Alpha male Brush-turkey

The first prohibition on eating the Australian brush-turkey is, for those of us who live nearby and become fascinated by them, it would seem like the betrayal of a friend.

The second reason, as anyone who tries to prepare this wild bird for the pot soon discovers, the carcass stinks and the cooked flesh tastes foul.

In days long-gone, my partner was of the 'duck hunting fraternity.' He came home one night with what we then called a 'scrub turkey.' He did all the plucking and gutting but struck out on getting me to cook it. The only option was to bury it in the garden. Soon after, my partner found he no longer enjoyed shooting anything but soda cans, lined up on a fence.

  • In our present backyard, Kookaburra, Drongo, Butcher birds, skinks and a blue tongue lizard enjoy treats taken from our hands or a feeding perch built for them. All are wild animals, having no reliance on us for their daily diet. Like us Humans, they just enjoy an occasional free treat.

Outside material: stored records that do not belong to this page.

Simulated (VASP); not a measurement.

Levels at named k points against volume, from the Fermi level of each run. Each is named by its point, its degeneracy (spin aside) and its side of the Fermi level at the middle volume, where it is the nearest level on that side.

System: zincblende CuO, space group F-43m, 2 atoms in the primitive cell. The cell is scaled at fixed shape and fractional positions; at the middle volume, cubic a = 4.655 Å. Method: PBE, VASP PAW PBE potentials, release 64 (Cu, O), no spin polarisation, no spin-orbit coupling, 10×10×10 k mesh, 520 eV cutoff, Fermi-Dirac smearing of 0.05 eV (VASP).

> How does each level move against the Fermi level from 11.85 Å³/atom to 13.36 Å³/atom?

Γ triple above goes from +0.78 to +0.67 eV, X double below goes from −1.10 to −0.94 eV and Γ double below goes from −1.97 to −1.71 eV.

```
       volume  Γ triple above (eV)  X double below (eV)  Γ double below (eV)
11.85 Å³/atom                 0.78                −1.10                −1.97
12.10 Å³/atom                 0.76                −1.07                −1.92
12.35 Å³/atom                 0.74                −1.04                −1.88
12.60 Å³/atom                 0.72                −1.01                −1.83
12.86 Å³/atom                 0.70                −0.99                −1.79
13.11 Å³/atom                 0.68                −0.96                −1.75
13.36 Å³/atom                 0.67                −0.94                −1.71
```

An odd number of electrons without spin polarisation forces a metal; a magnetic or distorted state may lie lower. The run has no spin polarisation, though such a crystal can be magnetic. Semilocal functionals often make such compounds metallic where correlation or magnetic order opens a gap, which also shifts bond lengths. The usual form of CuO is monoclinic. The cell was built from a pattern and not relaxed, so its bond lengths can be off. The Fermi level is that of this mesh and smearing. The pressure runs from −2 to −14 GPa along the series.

In August, a family of brush-turkey joined the fun. We'd glimpsed them visiting the enclosure next door, where they mingled with our neighbours' chickens. When a shopping experiment left us with an unwanted loaf of bread, my partner tore it into chunks and spread them in the belt of rainforest bordering our back garden.

  • Within days, we saw one turkey approach the house, pecking at the his reflection in the tinted windows. After sundown, he was back, peering in to follow our movements in the lighted interior.

A box of rolled oats, left over from winter, seemed a possible treat for our new arrival. We poured some oats into a bowl fitted with buffers of felt glued to its underside. This stopped its clatter against the patio bricks as the big bird dipped into the oats. Of course, we named him 'Chook-chook' for the way he took to feeding like the chickens.

  • Only as his companions joined him, did we realise how disrespectful we'd been. 'Chook-chook' made his rank clear as he chased the sub-ordinate male and the hen, every time they ventured from the forest and approached the bowl of oats. My partner, a true Aussie bloke, couldn't stand by while this bullying went on. He'd get between 'Chook-chook' and the others, distracting the bossy Alpha male so the other two could get their share of the food.

As often happens, the under-dog outsmarted the 'boss.' It managed to balance on a post of the metal fence around our swimming pool, no mean feat for a megapode like the brush-turkey. 'Red' – named for his bald head – brought off this trick by planting one foot on the post-top while clinging to the side rail with the other. We could sense his smug grin as the bossy bird kept his distance, put off by the presence of 'Red's' human guard. In time, my partner was unable to resist taking a bowl of oats with him on guard duty and holding it out for 'Red.' see pictures here

  • As October rolled in the breeding season, 'Chook-chook' grew his yellow wattle to double its size and brightened its colour to seduce the hen. She disappeared for two weeks, returning with not a feather out of place. More weeks have passed without 'Chook-chook' and we hope it means that, like all good mound-building father-birds, he's busy minding their chicks.©Dorothy Gauvin

Note:
Fossil finds in south-east Queensland tell of a much larger megapode from the Pleistocene era. ['Field Guide to Birds of Australia' Simpson & Day]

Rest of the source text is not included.